August 11, 1991|MICHAEL BARONE | Michael Barone is a senior writer for U.S. News & World Report and co-author of "The Almanac of American Politics."

Return for a moment to a time when the Democrats seemed about to inherit the world. It's October 1976, and at San Francisco International Airport, a group of Bay Area Democratic politicians are waiting to greet the man who has been running far ahead in the polls for weeks: Jimmy Carter. The tawny-brown San Bruno hills loom in the distance, and the air has almost a rosy hue in the late-afternoon light.

The largest and the loudest of the group is Phil Burton, rumpled and always standing just a little too close to the person to whom he's talking. Burton brought the rough manners and leftist politics of San Francisco's old dockworkers' unions to the House in 1964, where he was a kind of pariah, one of a handful who voted to abolish the House Un-American Activities Committee; standing here now, he seems destined to become House Majority Leader, head of a party with 2-to-1 control of the House. Next to him, smiling cheerfully, is George Moscone, just elected mayor of San Francisco in the first city election in which gays were a major political factor. Nearby are San Francisco legislators Leo McCarthy, Speaker of the California Assembly, and Willie Brown, who delivered the stirring "Give me back my delegation" speech at the 1972 National Convention. From the East Bay is Pete Stark, the former "peace banker" now on the House Ways and Means Committee. Don Edwards, the civil libertarian who, as a senior member of the Judiciary Committee, helped lead the fight to impeach Richard Nixon, is from San Jose. And from the working-class suburbs of the Peninsula is local politico-turned-congressman Leo Ryan. Standing apart, typically, is Jerry Brown, at 38 already the Governor of California and a presidential candidate who has beaten Carter in several primaries, a new kind of Democrat with prospects of being President himself some day.

They stand waiting for a politician they scarcely know, whom they back more from a sense that his victory is inevitable than out of any political conviction--they approach this meeting with the cynicism of successful politicians and the justified mistrust of allies thrust upon them. In 1976 a lifetime of political domination and public policy making seemed to be ahead of them. The Democrats would soon control the White House, two-thirds of the House, almost two-thirds of the Senate. They seemed sure to appoint most of the federal judges and Supreme Court Justices. They controlled the governments of big states such as California and of most small states. America's newest generation of voters, the baby boomers, seemed even more Democratic than their New Dealer elders. Articulate opinion, in newspapers and on television, in the universities and even among many corporate executives, seemed solidly Democratic.

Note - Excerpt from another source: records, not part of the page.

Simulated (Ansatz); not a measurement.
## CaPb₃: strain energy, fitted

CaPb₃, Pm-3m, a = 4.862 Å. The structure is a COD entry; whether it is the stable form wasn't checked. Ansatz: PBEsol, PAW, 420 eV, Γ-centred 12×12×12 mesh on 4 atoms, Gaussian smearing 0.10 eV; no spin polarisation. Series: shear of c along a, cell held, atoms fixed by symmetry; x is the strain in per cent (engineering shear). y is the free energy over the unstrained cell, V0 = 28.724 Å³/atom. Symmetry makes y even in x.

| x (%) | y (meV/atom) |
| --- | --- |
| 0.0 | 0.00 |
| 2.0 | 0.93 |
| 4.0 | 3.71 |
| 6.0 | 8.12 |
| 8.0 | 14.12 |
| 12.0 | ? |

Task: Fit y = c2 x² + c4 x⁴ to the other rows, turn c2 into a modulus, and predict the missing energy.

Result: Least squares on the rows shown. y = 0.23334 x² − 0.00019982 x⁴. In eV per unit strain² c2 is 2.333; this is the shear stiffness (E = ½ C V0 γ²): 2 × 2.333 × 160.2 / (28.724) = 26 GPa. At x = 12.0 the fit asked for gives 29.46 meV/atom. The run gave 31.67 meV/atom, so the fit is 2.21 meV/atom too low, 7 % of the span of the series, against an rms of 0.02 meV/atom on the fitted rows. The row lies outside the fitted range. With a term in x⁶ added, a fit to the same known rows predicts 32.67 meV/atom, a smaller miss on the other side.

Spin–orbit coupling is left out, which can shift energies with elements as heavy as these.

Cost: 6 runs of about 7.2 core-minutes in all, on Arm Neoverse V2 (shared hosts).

But for these Democrats on the Tarmac, who represented the disparate strands of their party--South as well as North, suburbs as well as big city, working class and Catholic and labor and liberal and intellectual--the disappointment and professional failure ahead was to be of monumental proportions. Some met tragic fates: In 1978, Ryan was murdered in Guyana by fanatic followers of a cult led by Jim Jones. The same year, Moscone was murdered in his City Hall office by a disgruntled former city council supervisor. Burton lost the majority leader's job to Jim Wright of Texas in 1976 by exactly one vote, and died of a heart attack seven years later. McCarthy was ousted from the Speakership by his majority leader, Howard Berman, in 1980, who then lost the post to the wily Willie Brown. Jerry Brown, reelected to the governorship in 1978, was unable to win election to the Senate in 1982.

Only Stark and Edwards still have successful political careers, though both have suffered setbacks: Stark's catastrophic health-care bill, enacted in 1988, was repealed in 1989 after a wave of protest from voters, and the Civil Rights Restoration Act, which Edwards shepherded through Congress in 1990, was vetoed by President George Bush as so-called quota legislation and is still the center of much conflict.

But the most monumental disappointment was the career of the man they were waiting to greet. Jimmy Carter won only 51% of the vote when he was elected president in 1976, and was turned out of office four years later by Ronald Reagan, a politician whom these Democrats and most political pundits dismissed as an extremist and a 65-year-old has-been.

What happened? What went wrong for these Democrats--and for the party in general? Why are the Democrats, who have won only one of the past six presidential elections, seemingly locked out of the White House and on the defensive with American voters?